From your first post, you should strive to limit your posts to 100-200 words. It might take a little practice to craft your message in such a short space, but there are plenty of examples out there that will show you how you can get creative within these limitations.
A hundred words might not sound like a lot, but these parameters actually serve to benefit you as a marketer. Not everybody has the time to read a thousand-word blog post. But they can scan a shorter post and evaluate your company based on that little nugget of wisdom. And if people like what they see, they’ll be more inclined to share it with others.
Much like personal-based social media platforms like Facebook and Twitter, LinkedIn has embraced media like photos and videos. As a marketer, this helps you for a few reasons. The first is that people flat-out respond to this type of content more than they do to plain text posts. LinkedIn’s own metrics show that media-based content gets 98 percent more comments than text posts. You don’t even have to change anything about your content to achieve this effect. Simply attaching media to your regular posts will help to drive engagement.
Additionally, using media also has SEO implications that might not be obvious at first. As you garner a following on LinkedIn, your posts will be popular enough to be indexed by the search engines. This means that image or video posts will also be accessible when people conduct video and image searches on Google. Think of this as a nice residual bonus for a well-executed content strategy. It’s another way for people to find your company.
Encourage Posts from Employees
The entire premise of networking is that it allows an individual to have multiple irons in the fire. An individual job seeker is able to rely on a vast network of resources if they’re looking for a new position. The same principle applies for marketing on LinkedIn. You have far more at your disposal than just your company’s LinkedIn page.

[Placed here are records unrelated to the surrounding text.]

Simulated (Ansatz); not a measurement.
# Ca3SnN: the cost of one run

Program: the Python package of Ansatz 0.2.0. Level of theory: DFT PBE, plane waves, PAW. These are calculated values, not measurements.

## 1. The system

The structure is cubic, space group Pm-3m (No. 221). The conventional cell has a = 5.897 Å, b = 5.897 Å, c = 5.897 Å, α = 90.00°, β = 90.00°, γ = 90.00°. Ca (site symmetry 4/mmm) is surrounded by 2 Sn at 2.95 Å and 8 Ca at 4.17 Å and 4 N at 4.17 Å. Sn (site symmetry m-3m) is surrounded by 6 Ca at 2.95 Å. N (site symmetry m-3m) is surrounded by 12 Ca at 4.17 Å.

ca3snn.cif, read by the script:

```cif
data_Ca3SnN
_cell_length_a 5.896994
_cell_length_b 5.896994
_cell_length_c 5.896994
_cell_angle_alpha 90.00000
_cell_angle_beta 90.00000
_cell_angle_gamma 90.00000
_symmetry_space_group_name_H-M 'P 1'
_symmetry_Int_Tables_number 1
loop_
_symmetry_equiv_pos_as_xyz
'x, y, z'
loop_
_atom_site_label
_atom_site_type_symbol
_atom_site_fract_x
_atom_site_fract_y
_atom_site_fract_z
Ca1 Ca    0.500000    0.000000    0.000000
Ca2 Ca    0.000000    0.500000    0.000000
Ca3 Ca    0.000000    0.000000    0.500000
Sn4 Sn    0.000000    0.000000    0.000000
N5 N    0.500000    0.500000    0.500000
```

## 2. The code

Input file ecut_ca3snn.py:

Your employees are your greatest resource, and there’s no better place to embrace that sentiment than on LinkedIn. You can use your LinkedIn page to post content focusing on individual employees, such as an employee spotlight or an Employee of the Month. These are just a few ways you can showcase your employees for a job well done.
But that’s just the tip of the iceberg. Your employees can also share your posts, adding in their own two cents as a comment as they share your content. You can also invite employees to craft posts and even share their own material. This not only highlights the true collaboration that goes into making your company a success, but it also encourages employees to take ownership of the company’s achievements. This helps to boost employee morale — and that’s something that makes itself very evident in your posts.
The best content for LinkedIn isn’t sales-y, high-pressure content. Instead, it’s educational and engaging content that makes people feel like they already know you. Produce creative and compelling text that gives your audience something they won’t get elsewhere, and from your first post onward, provide examples of how this approach beats conventional advertising. Focus on building relationships with followers and employees alike, and you’ll have a large and engaged following before long.